The communion silver on the altar at Hungars Church was given to the congregation in 1741 by John Custis. His daughter-in-law, born Martha Dandridge, would soon be widowed and then marry a man named George Washington. The alms basin is older still, donated to a wooden chapel by Magothy Bay around 1690 by Lieutenant Governor Francis Nicholson. The current brick church, the third parish church of Hungars Parish, was built around 1742 in what was then called Church Neck, on land that the Accawmacke people had farmed and fished for centuries before any of these names arrived.

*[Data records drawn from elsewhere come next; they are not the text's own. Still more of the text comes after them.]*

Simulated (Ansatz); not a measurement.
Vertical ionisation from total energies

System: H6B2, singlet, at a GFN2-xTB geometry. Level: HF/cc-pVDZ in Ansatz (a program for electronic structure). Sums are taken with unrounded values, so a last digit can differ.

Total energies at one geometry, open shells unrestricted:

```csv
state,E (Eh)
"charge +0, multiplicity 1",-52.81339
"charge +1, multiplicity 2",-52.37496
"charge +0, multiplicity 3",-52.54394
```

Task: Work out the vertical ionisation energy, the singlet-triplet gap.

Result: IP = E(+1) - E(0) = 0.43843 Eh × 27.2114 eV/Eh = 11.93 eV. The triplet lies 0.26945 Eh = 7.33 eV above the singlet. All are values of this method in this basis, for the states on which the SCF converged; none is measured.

Before the English came, this land was the homeland of the Accawmacke, an Algonquian-speaking people who had built a network of small towns up and down the Delmarva Peninsula. The colonists who arrived in the 1630s adopted the name Accawmake Shire for their new outpost and gave it one of the eight original shires of Virginia. The first clergyman assigned to the area was the Reverend Francis Bolton. The Reverend John Cotton patented land here and served as the parish's second rector from about 1632 to 1645. When his vestryman Robert Vaughn died that last year, his bequest of tobacco was used to build a wooden church called Nussawattocks. Hungars Parish was organized in 1642 with King's Creek as its boundary, and in 1663 Accomac Parish was carved out of its northern reaches. By 1690 a wooden church stood at Church Neck, by Magothy Bay, and the parish had begun the slow work of putting roots into the marshy ground.
In 1653 a wealthy vestryman named Stephen Charlton, who had quarreled with the Reverend Cotton, donated land for a glebe to support the parish minister and may have funded the construction of a church. Two years later he was dead. His will left his estate to the church on the condition that his daughters die first, an unusual but legally binding provision. One daughter was married at the age of twelve and died shortly afterward in childbirth, a tragedy of a kind common enough in the seventeenth century to be unremarkable in the records but devastating to the family. Litigation over the Charlton estate dragged on for over a century, flaring again in the early 1800s after the disestablishment of the Episcopal Church. The Glebe of Hungar's Parish remained the official rectory from 1745 until 1850. The last rector to live at the glebe was the Reverend Francis Upton.
The current Hungars Church is the third parish church of Hungars Parish, built around 1742, likely prompted by the establishment in 1731 of a ferry from nearby Hungars Creek to York and Hampton. The new brick church was, before the Revolution, the second-largest in Virginia. A will from 1759 mentions a "new church on Hungar's Creek," confirming the date. The disestablishment of the Episcopal Church around 1802 emptied both the Magothy and Hungars chapels, which were stripped and abandoned. The parishioners met in the Eastville courthouse for years. The communion silver and alms basin were carefully preserved. The church came back to life in 1819 as the local economy revived, and a major renovation followed in 1851 by a contractor from Snow Hill, Maryland; the building was shortened from ninety-two feet to about seventy-four feet, and the gallery, which had once held seating for the people the church did not welcome below, including the enslaved people who attended services in segregation, was reworked. The renovation reduced the building's footprint to what stands today.
Since 1828 the parish has had two churches. Christ Church at Eastville was built that year on land donated by Severn E. Parker of Kendall Grove, replacing the abandoned Magothy chapel. Both churches stand today; both are on the National Register; Christ Church is part of the Eastville Historical District. Hungars Church was added to the National Register in 1970. The brick is laid in Colonial style with four-bay north and south facades, two-bay end walls, and a gable roof with a modillioned cornice; the cornice, roof, and floor may date from 1922 renovations. Air conditioning came in 1985; the pulpit was renovated in 1991-92. Sunday services continue. The communion silver that Martha Washington's first father-in-law donated almost three hundred years ago still sits on the altar at Hungars, polished, used.
Hungars Church stands at 37.45N, 75.92W in the unincorporated community of Bridgetown, Northampton County, on the Eastern Shore of Virginia. The brick Colonial structure is small and surrounded by churchyard and farmland; best spotted at 1,500-3,000 feet AGL on a clear day. The Chesapeake Bay coastline is just west, the barrier islands east. Nearest airports: KMFV (Accomack County) to the north, KORF (Norfolk International) across the bay to the southwest, and KSBY (Salisbury Regional) farther north in Maryland. Christ Church at Eastville, the sister congregation, lies about nine miles south.